Bank Ranks Second For Start-up Capital
By Jim Freer
Friday, January 21, 2005


Stonegate Bank has raised $40 million - the second-largest start-up capital for a Florida bank - and plans to open its Fort Lauderdale headquarters on Feb. 14.

The amount of starting capital is second only to Miami-based Great Florida Bank, which raised $59 million before it opened last June, according to Business Journal research and bank regulators' records.

But Stonegate's initial success may be just the beginning of more investment in the bank, which will be based at 1430 N. Federal Highway - the former site of the now-closed Florida Philharmonic Orchestra.

Stonegate officials are planning to raise more capital with an IPO late next year or early in 2007, said David Seleski, the bank's president and CEO.

To build Stonegate's record-worthy capital, organizers said they used their contacts on Wall Street and other financial centers. They also took their sales pitch to money management firms - a rare step for a start-up bank.

Institutional investors almost always require profits and a trend of growing revenues before investing in banks. But Stonegate's application projects the bank will be profitable by mid-2006.

The bank expects to quickly attract customers and establish a business banking niche, because it will use its $40 million "to hire our lending team and start building our infrastructure from the start," Seleski said.

That includes private banking and investment services.

By mid-March, the bank plans to add an office at 301 Yamato Road in Boca Raton. That was the site of a Northern Trust Bank of Florida office before the bank relocated within the city last February to 3100 N. Military Trail.

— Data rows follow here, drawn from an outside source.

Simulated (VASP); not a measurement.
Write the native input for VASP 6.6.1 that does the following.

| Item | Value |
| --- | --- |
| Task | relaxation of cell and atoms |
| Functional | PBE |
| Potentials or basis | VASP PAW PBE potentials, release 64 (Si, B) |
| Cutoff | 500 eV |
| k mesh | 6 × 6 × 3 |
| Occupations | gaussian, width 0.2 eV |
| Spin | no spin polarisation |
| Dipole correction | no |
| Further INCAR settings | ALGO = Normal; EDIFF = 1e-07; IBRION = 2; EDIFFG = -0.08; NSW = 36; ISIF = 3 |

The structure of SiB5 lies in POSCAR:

Stonegate's first two offices are in areas that "seem to fit the niche for a bank that wants to focus on wealth management and business lending," said Ken Thomas, president of Miami-based, which advises banks on choosing branch sites.

Stonegate will concentrate on loans to local businesses with $50 million or less in annual revenue and commercial real estate lending, with an emphasis that includes developers of townhouse complexes, Seleski said.

The bank will offer trust accounts and investment management, through an alliance with Norcross, Ga.-based Triad Advisors.

Stonegate's plans include possibly adding branches in northern Palm Beach County and northern Broward County in 2006.

The Florida Division of Banking approved Stonegate's application Dec. 23. The bank expects to receive approval from the Federal Deposit Insurance Corp. by the end of this month, thus enabling it to open.

Seleski, 39, was South Florida president for Jacksonville-based Florida Bank prior to its merger last July into Orlando-based Mercantile Bank. He previously headed South Florida private banking operations for Birmingham, Ala.-based SouthTrust Bank.

Rather than joining Mercantile to head South Florida operations, Seleski contacted some former customers and other friends with a goal of forming a bank.

Stonegate sold its privately held stock at $10 a share to 258 investors. That included several dozen local business people who invested the minimum $10,000, buying 1,000 shares.

Robin Rodriguez, a Miami-based investment banker, is Stonegate's chairman and biggest investor, with 150,000 shares, a $1.5 million investment.

A former client of Seleski's, he is a partner in Anglo-American Financial, a Charlottesville, Va.-based hedge fund.

Rodriguez joined Seleski in marketing Stonegate to executives of money management firms in New York, Boston and Philadelphia.